What’s it all about?:
Ada Sibelius is raised by David, her brilliant, eccentric, socially inept single father, who directs a computer science lab in 1980s-era Boston. Home-schooled, Ada accompanies David to work every day; by twelve, she is a painfully shy prodigy. The lab begins to gain acclaim at the same time that David’s mysterious history comes into question. When his mind begins to falter, leaving Ada virtually an orphan, she is taken in by one of David’s colleagues. Soon she embarks on a mission to uncover her father’s secrets: a process that carries her from childhood to adulthood. What Ada discovers on her journey into a virtual universe will keep the reader riveted until The Unseen World’s heart-stopping, fascinating conclusion.
What did I think?:
The Unseen World has been one of my most anticipated reads in a long time. I have been so excited at the thought of reading it after seeing some amazing reviews out there and finally got round to it at the end of last year. You know when you just have a feeling that you’re going to love a particular book and it goes beyond even what you expected of it? This was the case with this mesmerising novel. Let me just tell you the synopsis does not do it justice. I got about thirty pages in and realised this story was something very special indeed. It’s about so much more than what “it says on the tin,” and I adored every single moment I spent reading it. It’s one of those books that’s automatically earned a place on my favourites shelf, I definitely plan on re-reading it in the future and I’ve already pushed it into the hands of a good friend and will continue to recommend it to others.

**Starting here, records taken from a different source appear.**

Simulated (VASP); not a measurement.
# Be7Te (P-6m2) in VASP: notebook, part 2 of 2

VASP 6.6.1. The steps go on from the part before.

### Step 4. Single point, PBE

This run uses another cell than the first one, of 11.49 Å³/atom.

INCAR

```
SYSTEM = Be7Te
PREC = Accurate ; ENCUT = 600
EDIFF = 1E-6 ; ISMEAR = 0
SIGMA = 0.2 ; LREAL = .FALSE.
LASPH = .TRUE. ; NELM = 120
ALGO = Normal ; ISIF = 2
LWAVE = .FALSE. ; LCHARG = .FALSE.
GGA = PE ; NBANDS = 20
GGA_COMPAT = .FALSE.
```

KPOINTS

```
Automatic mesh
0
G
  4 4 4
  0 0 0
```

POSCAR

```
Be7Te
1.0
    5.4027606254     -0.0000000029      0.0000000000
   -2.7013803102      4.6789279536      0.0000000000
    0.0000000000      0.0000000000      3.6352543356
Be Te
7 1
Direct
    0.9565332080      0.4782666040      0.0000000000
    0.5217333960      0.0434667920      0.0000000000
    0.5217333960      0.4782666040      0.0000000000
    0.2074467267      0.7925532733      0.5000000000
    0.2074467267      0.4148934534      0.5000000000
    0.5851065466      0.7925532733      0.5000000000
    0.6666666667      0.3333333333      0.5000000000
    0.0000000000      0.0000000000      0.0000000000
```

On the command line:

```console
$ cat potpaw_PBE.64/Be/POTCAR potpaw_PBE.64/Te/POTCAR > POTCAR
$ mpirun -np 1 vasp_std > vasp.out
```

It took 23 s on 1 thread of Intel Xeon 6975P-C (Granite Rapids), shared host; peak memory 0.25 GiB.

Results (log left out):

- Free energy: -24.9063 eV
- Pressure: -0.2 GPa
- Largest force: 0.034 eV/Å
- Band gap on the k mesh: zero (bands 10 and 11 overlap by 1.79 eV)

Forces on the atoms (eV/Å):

Our main female protagonist is Ada Sibelius who is twelve years old when the story first begins. Ada has a bit of an unusual family situation, although for her it is perfectly normal and all she has ever known. She has been raised by her father David, never known her mother and is home schooled often assisting her genius father in his laboratory where they are working on ELIXIR, the first Artificial Intelligence program. Like David, Ada is highly intelligent and proficient in coding, physics, technology and literature and counts her family as David’s lab colleagues who she can converse with like an adult about numerous subjects.
However, Ada is beginning to notice differences between herself and the average twelve year old girl in America and these differences become far more apparent when her father starts to lose his mental faculties and she is forced to live a whole other way. Before things get too awful, David left Ada a floppy disk that contains a code. If she deciphers what the code means she will finally discover secrets she could have never imagined about her father. As she struggles to unravel the puzzle she learns not only about her father’s mysterious past but who he really is as a person with clues for her own identity and this discovery is set to change her life forever.
I really hope I’ve made at least one person suitably intrigued about what this novel is about because it’s one of those books that just deserves to be read by anyone who loves literary fiction. I’m not into coding or computer based narratives at all but there’s something about The Unseen World that makes it so much more that just a geeky science narrative. Ada is a wonderful, memorable protagonist and her relationship with her father stole my heart from the very beginning. I loved that we also got to see much more of her life than you might do with any other novel i.e. we first meet her in the 1980’s as a twelve year old and throughout the novel the narrative shifts between this time period and the present time of the 2010’s when she is in her forties. It made me feel like I knew her much better as a character, watching her grow up and develop from a tentative teenager into a confident woman.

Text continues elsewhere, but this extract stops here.